Notes from Kumasi
Leaving Accra we departed for Kumasi– there was a change of pace in this dusty Ashanti city. Flying in, the low-rise collection of housing and settlements spreads across the horizon. The city has a hotter, inland climate, but the KNUST campus has this relieved somewhat by its lush mature vegetation. A visit to the recently restored KNUST Staff Club and walk around the campus to the ‘central area’, gave a good feel, and introduction to KNUST.

KNUST Senior Staff Club House, designed by Cubitt
The following day united us with more visiting staff from University of Edinburgh and we set off on an extended excursion to various buildings in Kumasi city. Fry and Drew’s Prempeh College and Opoku Ware schools, are visited first and present us with a first hand view of this couples’ best exemplars of institutional tropical modernism. Visits followed to Nickson’s Anglican Cathedral, a towering structure, with less external architectural sophistication than F+D’s educational oeuvres, but provided interiors that successfully captured the spirit of high Anglicanism in its light-filled interior.

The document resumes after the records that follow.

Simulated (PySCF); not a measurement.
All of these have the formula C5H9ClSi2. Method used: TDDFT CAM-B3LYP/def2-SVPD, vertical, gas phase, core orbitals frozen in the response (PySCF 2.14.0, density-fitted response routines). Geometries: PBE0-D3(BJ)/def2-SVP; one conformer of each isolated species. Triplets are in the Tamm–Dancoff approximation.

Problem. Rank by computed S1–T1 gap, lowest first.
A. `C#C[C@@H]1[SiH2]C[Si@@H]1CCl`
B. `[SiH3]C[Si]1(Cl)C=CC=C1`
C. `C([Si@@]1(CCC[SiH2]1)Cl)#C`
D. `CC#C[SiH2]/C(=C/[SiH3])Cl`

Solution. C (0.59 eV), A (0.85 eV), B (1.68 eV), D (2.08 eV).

Anglican Cathedral, Kumasi, designed by R. Nickson from 1950
A dusk-tinted view of the campus concluded the day’s visitations, its welcome calm was a good antidote to the ‘busy-ness’ of the town. The buildings at the ‘Tech’, as it is colloquially called, sat sedately in their lush tropical setting, showing off Scott and Cubitt’s earliest university campus in Africa.
The historic ‘central’ administrative area of Kumasi formed the focus of the next day. The post office and Ghana electricity building suggest they are examples of late ‘PWD’ post war architecture, whilst the historic memorial to the West Africa Frontier Force, soldiers who fell in WW1 in Abbysinia (Ethiopia) and Burma (Myamaar) give us pause for remembrance. Walking up towards the military museum we find that although it is closed, we can still pay officially for a visit and take the chance. More than an hour later, we are overwhelmed with the sheer military-related history this deceptively small former garrison fort contained. As a colleague commented, “this gave [me] the context” to this city.

Kumasi GPO, designed by PWD?
Visits to the Asawasi and Fanti Town districts, the latter adjoining the Cathedral area, gave good examples of early housing layouts in Kumasi designs by known planners in some cases. At Fanti Town we inadvertently came across the’ coffin district’, and attempted a stop at the Bantana district of the town to photograph circular hut housing we had identified the day before. The military museum guide had confirmed that these historic huts still provided accommodation for the army. As the garrison was still camped at the site we could not investigate this much further.